Here I am placing my xml files under webapp/xmls/ directory, and parsing abc.xml file

def parse ( ) {
  // Getting context path here
  def webRootDir = sch.servletContext.getRealPath ("/")

  // Create a new file instance
  def f = new File (webRootDir + "/xmls/" + "abc.xml")

  // Parxing XML file here
  def items = new XmlParser ( ).parseText( f.text )
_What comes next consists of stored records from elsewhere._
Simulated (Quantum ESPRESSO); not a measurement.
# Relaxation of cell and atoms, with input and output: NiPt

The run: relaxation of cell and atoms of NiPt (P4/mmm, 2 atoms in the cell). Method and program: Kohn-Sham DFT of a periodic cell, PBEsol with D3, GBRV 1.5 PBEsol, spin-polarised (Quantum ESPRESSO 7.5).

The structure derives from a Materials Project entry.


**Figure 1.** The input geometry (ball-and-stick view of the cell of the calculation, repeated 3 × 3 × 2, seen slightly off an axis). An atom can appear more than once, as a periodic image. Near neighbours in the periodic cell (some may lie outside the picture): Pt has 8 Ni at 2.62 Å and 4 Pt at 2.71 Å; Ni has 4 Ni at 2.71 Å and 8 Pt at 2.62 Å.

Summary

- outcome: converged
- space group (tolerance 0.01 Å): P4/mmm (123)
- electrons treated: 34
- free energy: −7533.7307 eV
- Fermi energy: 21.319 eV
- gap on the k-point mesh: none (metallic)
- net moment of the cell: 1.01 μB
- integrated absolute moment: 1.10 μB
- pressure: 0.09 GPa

  // iterating through XML blocks here
  items.question.each {
        // Creating domain class object to save in DB
    def question = new Question ( )
    def node = it
    question.with {
    qtext = node.qtext.text()
    answer = node.answer.text()
    if (!hasErrors() && save(flush: true)) {
      log.info "mcq saved successfully"
    } else
    errors.allErrors.each {
          err->
              log.error err.getField() + ": "
              log.error err.getRejectedValue() + ": " + err.code
    }
   }
 }
}

This is the sample XML (abc.xml) file:

<qns>
  <question id="q1">
    <qtext> First letter of alphabet is?</qtext>
    <answer>A<answer>
  </question>

  <question id="q2">
    <qtext> Second letter of alphabet is?</qtext>
    <answer>A<answer>
  </question>
  .
  .
  .
  .
</qns>

Hope this will help ..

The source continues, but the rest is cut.